Step 1: Plan Your Design

Technically, this step is optional, but things will go a lot smoother if you don't skip it. Designing beforehand lets you plan out the exact type and amount of pieces you'll need for your hanging, so we encourage you to sketch out your complete design before diving in (see tip below for design and pattern inspiration). However, if you're the type who loves to design on the fly, by all means, go for it. We, on the other hand, chose not to chance it!

(Image: Maya Marin)

Tip

Polymer clay hangings are pretty much jewelry for your walls, right? So in addition to seeking out other clay wall art designs for inspiration, make sure to check out images of dangly geometric statement earrings and necklaces for more design ideas.

Step 2: Roll Out Clay

Using your acrylic roller, take a 2-inch sized ball of polymer clay and roll it out to about a quarter-inch thickness (see tip below).

(Image: Maya Marin)

Tip

Most clay needs to be conditioned in order to make it more pliable and/or less crumbly. The older the block of clay, the more conditioning it will need. To do so, simply roll out the same piece of clay repeatedly while occasionally kneading it with the heels of your hands. The warmth of your hands helps to soften hardened clay. Continue rolling and kneading until it's supple and no longer crumbles.

Step 3: Cut Shapes

Once your clay is rolled out, cut out as many shapes as your rolled-out piece allows. Continue until all required pieces are cut. We HIGHLY recommend that you create at least two of each required piece in case any break along the way. Trust us, it's not much extra work, and you'll be glad you did!

(Image: Maya Marin)

Place pieces on a glass baking dish (lined with parchment or foil if you also use this dish for food (see the tip in Step 4 below) or upon a glazed ceramic tile. Use a toothpick or a similar tool to poke a hole at the top and bottom of the piece as shown — or just a hole at the top of the piece if it will be the bottom piece of a strand.

(Image: Maya Marin)

Step 4: Bake Clay

Bake clay pieces according to the manufacturer's instructions. Typically, polymer clay is baked at around 275 – 300 degrees F (135 – 149 Celsius) for 15 – 30 minutes, depending on the thickness. A quarter inch of thickness will need about 15 - 20 minutes baking time. (See tip box below.) Allow baked pieces to fully cool before moving on to the next step.

(Image: Maya Marin)

Tip

For more information about the particular polymer clay we used, please visit the Sculpey FAQ page. Note that different brands of polymer clay have different formulas, so for detailed baking guides and safety considerations, please refer to the product manufacturer's instructions.

Step 5: Paint

If you used pre-colored clay and you prefer solid-colored shapes, then you can skip this step. If you'd like to get a bit more craftsy, then bust out your paint brushes and go to town!

(Image: Maya Marin)

To keep things simple, we used a limited-color palette and decorated the pieces with eye-catching yet easy-to-freehand designs like sunbursts, color blocks, imperfect lines, and dots. A monochromatic color palette would also be really chic. Above all, have fun, and go wherever your design sensibilities lead!

(Image: Maya Marin)

Lay out all painted pieces according to your design and allow to dry completely before proceeding to the next step.

(Image: Maya Marin)

Step 6: Assemble Pieces Into Strands

Now you'll create the individual strands for your wall hanging by connecting pieces with wire (as we did) or tying them together with sturdy cord such as nylon or twine. We chose wire to add a metallic element to our design, as well as for its inherent strength. Plus, you won't have to worry about tying knots that may come undone. However, unless you're a wire-working pro with the right tools at your disposal (which is not us) be aware that using wire will yield a wavy and stiff rather than straight and dangly strand. We like the organic feel this imperfect waviness lends, as it complements the raw wood of the tree branch and folksy hand-painted designs. However, if you'd like cleaner lines and an articulated hanging, tie your pieces together using cord.

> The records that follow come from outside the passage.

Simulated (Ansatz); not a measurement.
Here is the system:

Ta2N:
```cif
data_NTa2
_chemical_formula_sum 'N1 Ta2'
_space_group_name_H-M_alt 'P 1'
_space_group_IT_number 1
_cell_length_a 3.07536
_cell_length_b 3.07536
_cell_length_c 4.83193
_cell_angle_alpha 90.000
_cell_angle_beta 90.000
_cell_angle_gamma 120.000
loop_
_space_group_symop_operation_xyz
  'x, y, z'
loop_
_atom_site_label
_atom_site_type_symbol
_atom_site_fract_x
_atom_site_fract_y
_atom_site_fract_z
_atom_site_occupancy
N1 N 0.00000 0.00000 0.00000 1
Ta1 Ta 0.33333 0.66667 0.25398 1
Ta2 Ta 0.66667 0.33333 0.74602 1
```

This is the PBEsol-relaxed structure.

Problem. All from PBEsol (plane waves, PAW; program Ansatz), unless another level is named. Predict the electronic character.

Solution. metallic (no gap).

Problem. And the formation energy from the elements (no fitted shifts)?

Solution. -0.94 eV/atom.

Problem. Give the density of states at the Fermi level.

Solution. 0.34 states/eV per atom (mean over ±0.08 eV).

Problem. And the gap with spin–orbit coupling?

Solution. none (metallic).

If using wire, cut a 3-inch piece and insert it about 1 inch into the topmost piece of your first strand, then bend into a hook as shown.

(Image: Maya Marin)

Twist the wire ends together to connect them and secure the polymer clay piece to it. Be careful while twisting! Twist only the wire and, though you may be tempted, DO NOT hold onto the clay piece to use as a handle for twisting. This strain will almost assuredly break your polymer clay piece.

Once you've twisted the end of the wire around itself, insert the opposite end into the next piece of clay in your strand and twist the wire in the same way as you did the first.

(Image: Maya Marin)

The first two pieces of your strand are connected.

(Image: Maya Marin)

Continue connecting pieces the same way until all strands of your design are complete.

(Image: Maya Marin)

Step 7: Connect Strands to Branch (or Dowel)

Cut a piece of wire long enough to give you the desired length of wire between the first clay piece on the strand and the branch, adding about 4 inches extra for fastening. Connect one end of the wire to the first clay piece of the strand as you did in Step 6. Similarly, connect the other end to the branch by looping it around the branch (or dowel for a more finished/clean look) and then twisting it around itself as shown. The first strand is fastened.

(Image: Maya Marin)

Connect all strands along the branch where desired.

Step 8: Connect Hanging Wire or Cord

Finally, take a piece of wire or cord approximately 24-inches (we used thicker, 20 gauge wire for added strength) and wrap (or tie) it around both ends of the branch allowing you to hang up your handiwork.

(Image: Maya Marin)

All done and ready to hang!

(Image: Maya Marin)

Step back and take a moment to appreciate your gorgeous polymer clay masterpiece. That's right — take all the time you need.